What Are Your Favorite Writing-Related Resources?
As I mentioned in my post last week, I’ve been a huge fan of Angela Ackerman and Becca Puglisi’s work for years. In addition to their helpful blog, they’re the genius duo behind the Thesaurus books and the One Stop for Writers website.
So to celebrate the 10th anniversary of their blog (and to improve my mega-posts listing every writing craft skill I could think of for story development, line editing, and copy editing), I held a giveaway contest over the past week for everyone suggesting improvements to those Writing Craft Master Lists. The winner will get $40 to spend on Angela and Becca’s super-helpful Thesaurus books.

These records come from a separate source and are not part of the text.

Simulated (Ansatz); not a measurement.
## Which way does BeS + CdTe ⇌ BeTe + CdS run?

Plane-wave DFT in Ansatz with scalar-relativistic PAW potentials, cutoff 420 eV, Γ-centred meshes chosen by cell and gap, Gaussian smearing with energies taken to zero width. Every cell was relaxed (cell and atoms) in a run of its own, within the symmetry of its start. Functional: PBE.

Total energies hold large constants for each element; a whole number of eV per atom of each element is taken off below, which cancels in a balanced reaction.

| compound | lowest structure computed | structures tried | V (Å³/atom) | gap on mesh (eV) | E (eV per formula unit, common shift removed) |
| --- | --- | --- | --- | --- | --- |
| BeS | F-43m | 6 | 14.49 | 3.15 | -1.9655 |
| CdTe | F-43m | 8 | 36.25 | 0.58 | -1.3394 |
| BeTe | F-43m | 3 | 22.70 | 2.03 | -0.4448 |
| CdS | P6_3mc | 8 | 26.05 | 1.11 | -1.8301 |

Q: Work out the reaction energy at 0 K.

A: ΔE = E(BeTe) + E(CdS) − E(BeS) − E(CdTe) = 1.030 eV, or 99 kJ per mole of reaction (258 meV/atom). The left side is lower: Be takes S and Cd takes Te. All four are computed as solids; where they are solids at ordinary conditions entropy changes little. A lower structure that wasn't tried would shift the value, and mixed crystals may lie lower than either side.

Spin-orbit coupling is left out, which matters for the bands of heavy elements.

Today, I’m announcing the winner, but first I thought we could share our favorite writing-related books and resources. Scroll down to add your suggestions. *smile*
My Favorite Writing-Related Books
The Emotion Thesaurus: A Writer’s Guide to Character Expression
This book has been my #1 Go-To Writing Help book ever since it released. With 2 full pages of ideas about how to show character emotions for each of the 75 different entries, we can learn endless options for the physical signs, internal thoughts, and internal sensations (visceral reactions) for every emotion, whether the character is the point-of-view character or not.
I could go on for pages and gush about the awesomeness of this book. *grin* Instead I’ll just point you to my post about how we can use this resource to improve our writing.
The Positive Trait Thesaurus: A Writer’s Guide to Character Attributes and The Negative Trait Thesaurus: A Writer’s Guide to Character Flaws
Finding the perfect mix of strengths and weaknesses for our characters can be difficult. We need to choose the right blend of strengths that make them admirable and worth rooting for—without making it too easy for them to succeed—and we need to figure out which flaws best fit our characters.
These books, cousins to the Emotion Thesaurus above, are great tools for creating three-dimensional characters. Check out the guest post by Becca (one of the co-authors) for more about how these books can be used in our writing.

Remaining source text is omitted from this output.